Wander Franco’s big league career spans just 70 games and 104 days, but Yancen Pujols of El Caribe, a news outlet in Franco’s native Dominican Republic, reports that the Rays have put forth what would be a record-setting contract offer to the 20-year-old shortstop (Twitter thread). Exact terms aren’t known, but Pujols indicates that the offer is at least ten years in length and would land somewhere in the $150-200MM range. That’d go well beyond the eight-year, $100MM contract Ronald Acuna Jr. signed in Atlanta — the current record for a player with under a year of Major League service time.
The Rays are among the many teams who regularly show interest in early-career extensions. That’s largely a necessity for them to retain homegrown stars, given the payroll restrictions ownership places on the front office. That said, while Tampa Bay has had some success in this regard in the past — Brandon Lowe, Evan Longoria, Matt Moore and Chris Archer all signed team-friendly extensions with under one year of MLB service time — the reported terms here would dwarf any contract ever handed out by the franchise, regardless of service time. (Longoria’s second extension — a six-year, $100MM pact — is the current franchise record.)

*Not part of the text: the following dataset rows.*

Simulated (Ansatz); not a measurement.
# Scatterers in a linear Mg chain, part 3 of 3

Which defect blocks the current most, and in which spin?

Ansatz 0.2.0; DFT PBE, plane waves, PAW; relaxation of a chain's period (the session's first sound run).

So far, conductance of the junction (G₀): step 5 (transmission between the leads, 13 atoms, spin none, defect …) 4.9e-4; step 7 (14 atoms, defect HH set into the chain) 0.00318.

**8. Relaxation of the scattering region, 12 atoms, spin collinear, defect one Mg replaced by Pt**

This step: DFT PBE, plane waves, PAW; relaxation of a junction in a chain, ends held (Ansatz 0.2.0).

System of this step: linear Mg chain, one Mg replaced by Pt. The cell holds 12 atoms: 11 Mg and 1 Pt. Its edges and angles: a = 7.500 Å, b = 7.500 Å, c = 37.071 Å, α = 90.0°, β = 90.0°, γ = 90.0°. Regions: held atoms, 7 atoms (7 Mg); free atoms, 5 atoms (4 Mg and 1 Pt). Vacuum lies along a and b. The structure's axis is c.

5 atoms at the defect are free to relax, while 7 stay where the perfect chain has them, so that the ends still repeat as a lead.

It’s easy to see why the Rays are so bullish on Franco’s long-term outlook. The consensus No. 1 prospect in all of baseball for two years prior to his debut, Franco burst onto the scene at 20 years of age and slashed .288/.347/.463 with seven home runs, 18 doubles, five triples and a pair of stolen bases through 308 plate appearances. In spite of that youth, Franco looked like he belonged almost immediately — at one point reaching base in 43 consecutive games. That mind-boggling stretch, which spanned from July 25 to Sept. 29, saw Franco post a combined .329/.398/.545 batting line with more walks (9.1%) than strikeouts (8.1%). Franco went on to finish third place in AL Rookie of the Year voting despite appearing in just 70 games.
The Rays waited until late June to call Franco to the big leagues, all but ensuring that he’d avoid Super Two status under the current iteration of the arbitration system (which could change, depending on ongoing labor negotiations). As things currently stand, Franco wouldn’t even be arbitration-eligible until after the 2024 season, and he wouldn’t reach the open market until the completion of the 2027 campaign. A contract of 10-plus years in length would buy out all of Franco’s arbitration seasons and lock in at least four would-be free-agent years — plus any additional option years that could potentially be tacked on.